The school sent a note home
that they are in need of some supplies. Among some of the things on the list
are paper towels, cups, and juice boxes. All things that I can buy in bulk at
Sams Club. My thinking is I will drop
Aidan off at school and then head over to Sams Club with just the two other
boys. Problem. Rylan doesn’t sit it independently yet so I can’t sit him in the
cart. Maybe I will put him in the baby carrier. I start to get the baby carrier
out when I realize it may not be so easy to lift cases of juice with Rylan
strapped to my chest. Stroller it is. Do I take the single stroller and just
put Rylan in there or the double so Seark can sit in there too instead of the
nasty germ infested Sams Club shopping cart. Ok double stroller. The double
stroller is a lot harder to push with one hand though. Hmmmmm how does such a
simple trip to the store become such a dilemma? I don’t know but when all else
fails I can always call Stan.
Stan is my father in law. He is one of the nicest
people you could ever meet. You could call him at 3am and ask him to come watch
the kids and he will with no questions asked. He will make trips to the store
and let the kids ride him like a circus pony if that is what the day calls for.

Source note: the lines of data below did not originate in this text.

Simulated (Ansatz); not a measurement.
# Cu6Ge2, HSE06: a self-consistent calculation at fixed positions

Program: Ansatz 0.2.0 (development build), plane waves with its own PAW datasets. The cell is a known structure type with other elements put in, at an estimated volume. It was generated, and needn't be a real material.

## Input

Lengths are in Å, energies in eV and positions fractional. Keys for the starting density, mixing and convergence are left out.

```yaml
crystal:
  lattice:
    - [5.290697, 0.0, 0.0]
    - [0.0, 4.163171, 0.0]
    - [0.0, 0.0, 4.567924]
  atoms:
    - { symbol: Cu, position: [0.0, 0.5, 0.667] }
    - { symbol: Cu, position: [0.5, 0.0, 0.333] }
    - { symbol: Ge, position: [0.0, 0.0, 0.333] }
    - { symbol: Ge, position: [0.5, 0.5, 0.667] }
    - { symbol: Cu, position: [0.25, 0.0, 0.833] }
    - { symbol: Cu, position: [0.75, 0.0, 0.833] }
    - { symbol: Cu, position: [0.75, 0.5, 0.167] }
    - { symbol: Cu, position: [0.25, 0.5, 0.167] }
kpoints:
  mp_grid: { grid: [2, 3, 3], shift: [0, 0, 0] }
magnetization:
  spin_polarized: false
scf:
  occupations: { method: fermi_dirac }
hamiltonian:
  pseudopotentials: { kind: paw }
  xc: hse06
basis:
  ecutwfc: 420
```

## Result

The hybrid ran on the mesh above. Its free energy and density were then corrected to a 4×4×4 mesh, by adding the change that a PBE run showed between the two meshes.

My kids love him. They also totally abuse him. They play with him like he is
another child. He will let them color on him, be their punching bag, and play
obnoxious video games while Aidan mocks him for not “getting the game”. So I
call Stan knowing that he will undoubtedly say yes and that while his presence
will solve the stroller dilemma it will open a whole new can of annoying worms.
I pick him up and we head to
store. I get the kids in the double stroller and he gets a cart. We walk
through the entrance to be greeted by a young handsome uniformed guy that is
collecting money… I can’t even tell you for what. He starts with “mom can your
boy have a lollipop?” which he is already handing to Seark. Now of course I
have to give him something. Problem is I NEVER carry cash on me. I dig through
my bag. Nothing. I search through my wallet. Nothing. Then I remember that when
we were at home Seark stuffed a dollar in his pocket. Before I can get the
dollar from Seark my father in law hands the guy a 5 dollar bill. The guy smiles
at me and says “don’t worry about it beautiful your dad got it, and by the way
you got some gorgeous blue eyes you must have got them from him”. Two things he
is only being generous with the compliments because he was just given money and
my eyes are not blue. I thank him anyway and add I didn’t get his eyes though,
he isn’t my father. After saying that the young man collecting money became
very apologetic babbling on about why he assumed that he was and that he was so
sorry for the mistake when it dawned on me… now he thought that Stan is my
husband. “Oh god, he’s not my husband!” I told him less talking would probably
get him more money and headed inside. By the way there is nothing wrong with
Stan except that he is 40 years my senior and if these babies were ours… well
let’s not even go there. He is simply not my father, and definitely not my
husband.
Once inside the store Stan
encourages Seark to get out of the stroller and walk around with him. I will
tell you this no mom brings a stroller as optional seating. I have it because I
want you in it. Much like my children my
father in law has no sense of urgency. He does everything at his own pace. His
pace being slow-er than I would like but I can’t complain because he is doing
me a favor. Well I could complain but he would just tell me I need to relax and
carry on at his snail like speed.
There are two reasons my
father in law goes a store like this. One because I asked him to. Two so he can
troll the store for free samples. So let’s recap. We are walking at a speed of
slow working on stop. Seark is wreaking havoc. Stan is making a meal of free
samples. Perfect. Just what I had in mind. Finally we get everything that we
need and get on line. Stan is the talkative type. Especially to strangers. He
strikes up a conversation with the guy at the checkout counter who has
apparently nothing better to do than talk about the weather and the outrageous
price slim fast. No that wasn’t on the list. No we did not buy slim fast. At
some point we did walk by it. My answers to why it is priced the way it is did
not suffice so he had to ask someone else before we left the store. Needless to
say the rhymes and reasons to our current weather pattern were not uncovered
and the slim fast pricing system still remains a mystery but we got to know
Mike at register number five and his philosophies on such very well.
So what is the moral of this
story? I guess that this mom with multiple children of varying ages is still
trying to figure out how to get things done. Alone. I’m sure there is an easier way that has not
dawned on me just yet but when I have my aha moment as Oprah would call it will
certainly share it with you all.
You are too funny. I love your stories. Keep them coming.